Because he will be holding the highest office in the country in a matter of months, it is important to reflect on President Elect Trump’s potential view of executive power. But does it REALLY matter all that much? The past two presidential administrations have held vastly different views on the reach of executive power. The Bush administration was squarely in the “we can do pretty much whatever we want if we say national security” camp, while the Obama administration held the view of “we generally need to ask Congress if we want to do the big stuff”. While in theory, these views are highly divergent, in practice they have, essentially, been one and the same. While the Bush administration may not have believed it HAD to get Congressional permission to invade Afghanistan, it asked anyway. The same can be said of Iraq. When President Obama took office, it was easy for the administration to say they needed permission, because they already had it (the 2001 and 2003 Authorizations for the Use of Military Force (AUMFs) are still being applied to much of our international interventionism today). The change in stance was highly rhetorical, being used as a pseudo “get out of jail free” card when they wanted to punt a hard decision to the perpetually dysfunctional Congress (i.e. Syria).
Now that we have established that how Trump FEELS about executive power may not actually have much bearing on how he ACTS as the executive, let’s go ahead and explore that anyway. From early on in the campaign, it was pretty clear that Trump’s view of the presidency looked more autocratic than the system many of us are familiar with. He made statements about rewriting laws single-handedly, deporting 12 million illegal immigrants, banning all Muslims from entering the country, and even threatened political rivals. Vast over reaches threaten to further empower what lawmakers on both sides of the aisle have claimed has become a dangerously powerful presidency. Such a view of uninhibited executive authority working against the legislature contributed greatly to Trump’s strife, particularly with his own party leadership. I would say, without a doubt, that Trump’s view of executive power has consistently fallen more in line with that of the Bush administration.

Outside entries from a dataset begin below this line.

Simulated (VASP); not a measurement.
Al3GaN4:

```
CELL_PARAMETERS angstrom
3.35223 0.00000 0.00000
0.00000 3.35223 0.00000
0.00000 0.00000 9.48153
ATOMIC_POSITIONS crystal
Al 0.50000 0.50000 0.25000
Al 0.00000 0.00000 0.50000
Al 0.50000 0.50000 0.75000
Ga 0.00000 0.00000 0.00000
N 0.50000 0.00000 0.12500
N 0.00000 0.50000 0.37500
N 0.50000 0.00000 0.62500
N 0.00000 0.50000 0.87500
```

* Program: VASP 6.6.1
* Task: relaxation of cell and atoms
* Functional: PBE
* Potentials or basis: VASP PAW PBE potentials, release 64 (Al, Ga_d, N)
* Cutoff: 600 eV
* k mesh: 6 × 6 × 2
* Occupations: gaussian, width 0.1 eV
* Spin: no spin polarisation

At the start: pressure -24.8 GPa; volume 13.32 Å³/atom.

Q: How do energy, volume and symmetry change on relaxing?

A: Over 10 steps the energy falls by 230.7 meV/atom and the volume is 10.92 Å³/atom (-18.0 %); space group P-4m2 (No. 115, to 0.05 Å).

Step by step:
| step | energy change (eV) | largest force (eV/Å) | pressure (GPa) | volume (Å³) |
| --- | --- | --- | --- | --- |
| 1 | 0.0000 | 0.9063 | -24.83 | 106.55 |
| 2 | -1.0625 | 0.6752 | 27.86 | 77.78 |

So what does it mean? As far as domestic policy is concerned, there could be broad reaching implications for much of the American public. Or there could not be. How much was said that was simply campaign rhetoric? How much of what Trump said will he go through with? Domestically, he SEEMS to have softened up a bit, so who knows? In terms of foreign policy, Trump has appeared to espouse a very non-interventionist view. It takes decidedly less authority to do nothing than to do something, so I think the ramifications of a very broad interpretation of executive powers is less important. Less intervention, not more, could become the norm. Deference to Russia in crises throughout the Middle East and into Central Asia? Who knows? I’m not sure where we go from here, but if anything, Trump’s view of executive power and its resultant foreign policy will not be unlike the man himself, poorly informed and unpredictable.